What is the result of this statement?

Question

I am working through a prepared statement and ran into an interesting bit of date manipulation code. It is critical that I am understanding it correctly since I am doing a rewrite.

I googled the code directly and found something similar on SO, but it was not an exact match of the code (I know, it never is :-) I just need verification that I am interpreting it as only returning minutes seconds for the next day?

DECLARE @dEnd DATE = DATEADD(s,-1,DATEADD(mm, DATEDIFF(m,0,@dIncr)+1,0))

I am putting it in a conditional statement that is comparing it to the following:

DECLARE @dIncr DATE = CAST(@Month as varchar(2)) + '/01/' + CAST(@Year as varchar(4))

Edit Then the variables are ran using a cursor in this conditional statement:

WHILE ( @dIncr <= @dEnd )
BEGIN
--Random code
END

Edit 2 SQL Server v:

Microsoft SQL Azure (RTM) - 12.0.2000.8 
Nov 20 2018 21:01:54 
Copyright (C) 2018 Microsoft Corporation

Thanks ahead of time for any help out there!

Answer 1

 DATEADD(s,-1,DATEADD(mm, DATEDIFF(m,0,@dIncr)+1,0))

This gets the last day of the current month for the date @dIncr

Breaking this down:

DATEDIFF(m,0,@dIncr)+1

Says: Return the number of months + 1 for the date in the variable @dIncr since the sql date epoch of January 1 1900 (This is the 0 in the function)

DATEADD(mm, DATEDIFF(m,0,@dIncr)+1,0)

Says: Return the date represented by adding that previously calculated number of months to the sql date epoch January 1 1900

DATEADD(s,-1,DATEADD(mm, DATEDIFF(m,0,@dIncr)+1,0))

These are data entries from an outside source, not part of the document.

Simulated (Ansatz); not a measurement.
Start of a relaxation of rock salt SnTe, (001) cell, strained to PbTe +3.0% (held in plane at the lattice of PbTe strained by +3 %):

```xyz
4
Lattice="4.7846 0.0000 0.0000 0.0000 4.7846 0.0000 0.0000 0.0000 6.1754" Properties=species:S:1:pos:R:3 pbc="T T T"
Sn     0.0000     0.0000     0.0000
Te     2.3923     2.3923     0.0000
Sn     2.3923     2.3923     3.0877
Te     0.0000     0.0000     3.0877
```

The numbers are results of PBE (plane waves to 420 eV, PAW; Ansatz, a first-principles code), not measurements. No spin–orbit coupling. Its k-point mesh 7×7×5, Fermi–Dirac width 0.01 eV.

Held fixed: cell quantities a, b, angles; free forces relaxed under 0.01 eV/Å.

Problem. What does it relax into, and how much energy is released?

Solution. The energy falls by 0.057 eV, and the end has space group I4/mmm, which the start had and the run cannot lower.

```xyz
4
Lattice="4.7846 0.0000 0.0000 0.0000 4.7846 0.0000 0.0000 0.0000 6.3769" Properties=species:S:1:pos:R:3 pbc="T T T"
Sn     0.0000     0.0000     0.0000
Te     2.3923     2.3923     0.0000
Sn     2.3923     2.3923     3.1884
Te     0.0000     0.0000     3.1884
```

Says: Subtract a second from that date.

Answer 2

That's a "trick" to determine the last day of the month that your first date falls in. If you run it like this it becomes easier to follow:

DECLARE @dIncr DATE = '20170101';
DECLARE @dEnd DATE = DATEADD(SECOND, -1, DATEADD(MONTH, DATEDIFF(MONTH, 0, @dIncr) + 1, 0));
SELECT @dEnd;

Which will give an answer of 31-01-2017.